Engaging the CMO

Over the years, companies and organizations have sought to serve the needs of chief marketing officers, offering conferences and councils. Another sign of that outreach: Omniture recently launched CMO.com, a Web site with the tagline, “Insight & Resources for the Digital CMO.” At first glance, the Omniture site might look like another marketing ploy. But times are changing and CMOs are shifting more of their attention to the Web.

There’s an old, but true, joke that the average CMO’s lifespan within a company is roughly equal to the gestation of an elephant: 22 months. This situation can lead to a lot of ups and downs for people in this role as well as the company swapping these people in and out. It is difficult to continually change direction, focus, and targets with a marketing plan. As a result, there’s a need for some of the more traditional, seasoned types who fill these CMO positions to change their ways a bit. They must keep up on current trends and opportunities and ensure they are taking advantage of the newest things that can help drive their business.

Nothing has been more of a focus than the transition from traditional media to the Web. This includes display ads, paid search, and other ways to advertise and attract business. But it also includes the corporate site and any and all social conversations that occur, whether they are controlled, monitored, or influenced by the company at all. It’s safe to say that the CMO’s job has never been harder. There are numerous traditional methods that still make sense, yet there are a lot of digital opportunities controlled by the company that also make sense. And now CMOs must figure out how leverage and handle all of the loud word-of-mouth noise that can make or break the success of any single campaign plan or their careers.

So CMOs are looking to stay on top of trends. They want to find ways to raise the bar and make an impact on the business that they can share, learn from, and continue. They will seek to learn about this from places like the Omniture CMO site, as well as the many other sites out there that cater to this audience (including, of course, ClickZ) and from their peers.

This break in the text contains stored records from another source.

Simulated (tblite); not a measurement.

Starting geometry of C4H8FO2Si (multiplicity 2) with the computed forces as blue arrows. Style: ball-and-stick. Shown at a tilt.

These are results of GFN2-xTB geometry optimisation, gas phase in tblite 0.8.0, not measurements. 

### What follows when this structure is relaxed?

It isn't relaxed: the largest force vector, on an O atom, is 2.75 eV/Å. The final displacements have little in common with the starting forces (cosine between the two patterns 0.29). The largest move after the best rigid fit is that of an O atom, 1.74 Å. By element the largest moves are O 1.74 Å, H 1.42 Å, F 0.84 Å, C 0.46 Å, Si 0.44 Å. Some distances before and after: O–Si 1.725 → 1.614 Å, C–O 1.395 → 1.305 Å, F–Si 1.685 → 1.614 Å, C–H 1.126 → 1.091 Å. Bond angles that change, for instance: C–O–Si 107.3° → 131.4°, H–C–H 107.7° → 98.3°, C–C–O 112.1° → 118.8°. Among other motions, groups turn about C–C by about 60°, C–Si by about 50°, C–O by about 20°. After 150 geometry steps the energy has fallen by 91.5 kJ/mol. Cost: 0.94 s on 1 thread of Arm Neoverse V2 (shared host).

But CMOs will also look for knowledge from people within their own organization, experts in the different strategies, technologies, and the like. What does this mean to the people in charge of measurement, optimization, search, or social? It means there is a great chance to educate and share the benefits and potential upside in leveraging these opportunities.

In the past, I’ve written and spoken a lot about needing an executive sponsor to help shift an organization and change the culture — from launching something and then moving onto the next project to continuous improvement. This is done by defining goals, measuring against goals, identifying opportunities to improve, and acting on them. This can be through tuning a campaign using A/B or multivariate testing.

If you can prove the potential upside, this is your chance to get the executive support that you need to be successful and shift the organization. Take advantage of this and let me know how it goes!